An Ohio legislative task force, charged with exploring the possibility of increasing the state’s severance tax on unconventional oil and natural gas production, issued a 56-page report on Thursday that failed to recommend a new rate and instead cautioned that any hikes should be slowly phased in.

The report acknowledged that the oil and gas industry is “under financial duress,” with lawmakers asserting that exploration and production companies can ill afford new taxes at a time when oil and gas prices show no signs of a rebound. The report included roughly one page of recommendations and suggested establishing benchmarks, or triggers, that would have to be met before any rate hikes could be implemented. It stopped short of detailing the triggers, though.

The task force’s work is part of Ohio’s 2020 Tax Policy Study Commission, which is also exploring a flat income tax and examining tax credits and exemptions, among other things. The commission was created with a provision in the state’s latest biennial budget. Over the summer, after lawmakers failed to reach a compromise on the severance tax for inclusion in the budget, Republican leaders from the Ohio House and Senate said the task force would be created to generate more information for the general assembly to use in passing a higher rate (see Shale Daily, June 16).

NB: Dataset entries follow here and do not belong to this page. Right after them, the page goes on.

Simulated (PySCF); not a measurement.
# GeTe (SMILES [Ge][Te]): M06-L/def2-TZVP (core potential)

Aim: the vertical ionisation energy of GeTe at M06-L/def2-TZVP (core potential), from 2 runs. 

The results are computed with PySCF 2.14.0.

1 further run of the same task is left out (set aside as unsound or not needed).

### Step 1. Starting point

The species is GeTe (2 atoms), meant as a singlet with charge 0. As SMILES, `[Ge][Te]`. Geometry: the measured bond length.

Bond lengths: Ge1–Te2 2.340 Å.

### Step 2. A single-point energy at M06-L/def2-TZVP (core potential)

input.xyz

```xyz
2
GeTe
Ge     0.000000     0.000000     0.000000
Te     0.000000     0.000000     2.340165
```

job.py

Its report was due Oct. 1, but the budget provision establishing the commission did not take effect until late last month, which delayed the work. State Sen. Bob Peterson, a member of the task force and a co-chairman of the broader commission, told news media the group would not recommend a higher rate unless it was delayed and phased in.

Republican Gov. John Kasich, who since taking office in 2011 has proposed increasing the severance tax on several occasions by anywhere from 1.5-6.5% to help offset income taxes, called the task force’s work “disappointing” and said in a statement he would continue to push for an increase (see Shale Daily, Feb. 3). Ohio currently has one of the lowest severance taxes in the country, charging 20 cents/bbl for oil and 3 cents/Mcf for natural gas.

In its report the study group did say, however, that “Ohio’s total tax burden on the oil and gas industry is lower than or as low as every other state with a severance tax.”

But it cautioned against increasing the rate anytime soon, stressing in its report that the state “should not expect to see a new revenue stream materialize overnight until market conditions improve.” It added that any new revenue from an increased tax should be redirected to impacted communities; used to offset income taxes and to stimulate the state economy.

Shawn Bennett, executive vice president of the Ohio Oil and Gas Association, commended the task force’s findings and said his organization supports its recognition of the downturn in the industry.

“OPEC continues to manipulate the market in an effort to stifle the industry’s ability to continue investing in development, and we face an increasingly unpredictable and costly regulatory system at the federal level,” Bennett said. “Increasing regulations or taxes at this time would have a significant negative impact on the workers, landowners, businesses and industries throughout the state related to oil and gas development.”

The report is now expected to be considered by the broader tax policy commission as it works on its own recommendations for the state legislature.